It might be strange for someone like me to read and find this book helpful. I'm not especially religious and had never heard of Lectio Divina until recently.
I wanted to read the Bible, as a cultural reference as much as a religious guide. I found it very hard going in places, both factually and morally, and I struggled to understand how much of it could be viewed as a guide to living a good and proper life. I tried Bible study guides and founf them largely useless because for me they were very restrictive: they told me what to read and what to think about it.
But then I came across Reading with God completely by accident when a friend of mine left a copy lying around. I read a few pages and realised it could help so I bought a copy and it is very helpful indeed. It explains Lectio Divina very clearly and simply, what it is and how to practise it, what the difficulties and benefits are. The most important feature of the process for me being that Lectio Divina doesn't tell you what to think. It gives you the freedom to contemplate and reach your own conclusions.

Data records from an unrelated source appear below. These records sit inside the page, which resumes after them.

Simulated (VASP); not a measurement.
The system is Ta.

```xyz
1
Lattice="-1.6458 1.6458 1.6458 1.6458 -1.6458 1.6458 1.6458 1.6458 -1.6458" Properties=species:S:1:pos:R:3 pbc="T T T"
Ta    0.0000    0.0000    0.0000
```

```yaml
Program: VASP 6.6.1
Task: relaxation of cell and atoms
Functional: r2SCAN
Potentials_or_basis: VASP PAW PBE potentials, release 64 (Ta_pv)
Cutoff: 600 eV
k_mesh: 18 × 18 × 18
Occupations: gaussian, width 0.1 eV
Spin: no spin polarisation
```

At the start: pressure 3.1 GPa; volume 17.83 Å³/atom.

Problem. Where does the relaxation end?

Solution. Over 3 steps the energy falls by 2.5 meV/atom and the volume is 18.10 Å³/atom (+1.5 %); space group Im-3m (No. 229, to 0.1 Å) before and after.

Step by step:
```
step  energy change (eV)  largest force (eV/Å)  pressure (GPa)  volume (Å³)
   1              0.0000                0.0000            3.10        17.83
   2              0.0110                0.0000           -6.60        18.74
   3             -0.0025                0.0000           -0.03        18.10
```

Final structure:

Reading the Bible in this way has transformed, at least for me, a difficult process into something that is genuinely interesting and uplifting. As I said at the beginning, I'm not especially religious but I do now understand and appreciate the wisdom contained in the Bible much better than I did before, and much more than any study guides have been able to do.
I'd like to think this book will become much more popular with Bible readers, and to be honest, although Lectio Divina is obviously a practice designed for Christian reflection, there is no practical reason why the same idea can't be applied to any text requiring contemplation and reflection.